The whole world in an airplane

The disaster of the Air France Airbus A330 is with no doubt an event that will remain in history. Today, after over 24 hours of search operations by the air forces of three countries, the first pieces of wreckage were found. The story will go on for weeks before all the questions are answered. 

One aspect of this drama, however, remains largely unnoticed. It struck me as quite surreal to read the list of passengers: abroad the plane were,

58 Brazilian, 61 French, 26 German, 2 American, 1 South African, 1 Argentinian, 1 Austrian, 1 Belgian, 5 British, 1 Canadian, 9 Chinese, 1 Croatian, 2 Spanish, 4 Hunagrian, 3 Irish, 1 Icelandic, 9 Italian, 5 Lebanese, 2 Morroccan, 1 Filipino,  2 Polish, 1 Romanian, 1 Russian, 3 Slovakian, 1 Danish, 1 Estonian, 1 Gambian, 1 Swedish, 6 Swiss, 1 Dutch, 3 Norwegian and 1 Turk.

Yes, that’s right: no less than 32 nationalities were abroad that plane, flying from Rio to Paris, two main tourist destinations. A significant portion of the world! The plane carried a mix of businessmen – senior executives of French tire maker Michelin SA and German steelmaker ThyssenKrupp were on board – and regular tourists flying to one wonderful city to another.

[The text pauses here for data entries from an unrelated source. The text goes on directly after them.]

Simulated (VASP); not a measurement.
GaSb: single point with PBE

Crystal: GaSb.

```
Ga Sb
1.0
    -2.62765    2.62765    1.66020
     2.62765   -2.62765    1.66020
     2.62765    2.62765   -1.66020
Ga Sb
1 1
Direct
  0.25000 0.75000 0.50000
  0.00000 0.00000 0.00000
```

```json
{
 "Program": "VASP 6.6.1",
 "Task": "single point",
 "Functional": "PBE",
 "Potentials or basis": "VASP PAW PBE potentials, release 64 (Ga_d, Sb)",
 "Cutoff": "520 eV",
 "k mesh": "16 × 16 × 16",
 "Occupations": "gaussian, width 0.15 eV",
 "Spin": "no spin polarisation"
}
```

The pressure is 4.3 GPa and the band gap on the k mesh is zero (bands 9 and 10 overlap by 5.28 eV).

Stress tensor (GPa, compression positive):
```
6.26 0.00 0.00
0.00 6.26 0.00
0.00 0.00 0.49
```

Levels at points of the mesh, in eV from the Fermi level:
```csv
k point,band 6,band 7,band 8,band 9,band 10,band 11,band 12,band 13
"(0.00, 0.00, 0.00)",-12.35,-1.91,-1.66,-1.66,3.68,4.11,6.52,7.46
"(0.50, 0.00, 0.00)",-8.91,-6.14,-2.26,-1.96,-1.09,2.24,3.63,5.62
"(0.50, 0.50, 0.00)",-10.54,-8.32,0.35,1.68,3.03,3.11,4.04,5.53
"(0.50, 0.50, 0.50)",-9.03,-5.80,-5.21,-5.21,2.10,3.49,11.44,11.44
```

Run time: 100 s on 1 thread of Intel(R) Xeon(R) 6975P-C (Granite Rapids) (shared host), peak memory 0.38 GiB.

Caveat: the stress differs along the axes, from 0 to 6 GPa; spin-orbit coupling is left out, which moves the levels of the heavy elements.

In any case, the fact that all these nationalities were victims is food for thought. This was clearly an event that could only happen in globalized times. Right now citizens of countries in all 5 continents are following with anxiety the search for any trace of the plane that carried their fellow citizens.

The fact that the drama is being monitored by 24 hour news channels in (at least) every one of those countries makes the tragedy even greater, in an ever smaller world. Irreversibly, more and more tragedies will affect people from different countries.

But while the national media of these countries focuses on their own citizens, international journalism is missing a great chance to take in the great side of globalization: the fact that it shows that people are mixed, are everywhere, and are equal. Unfortunately, the Airbus disaster seems to prove exactly this. 

A transnational journalistic approach to events in this new era is still to be developed.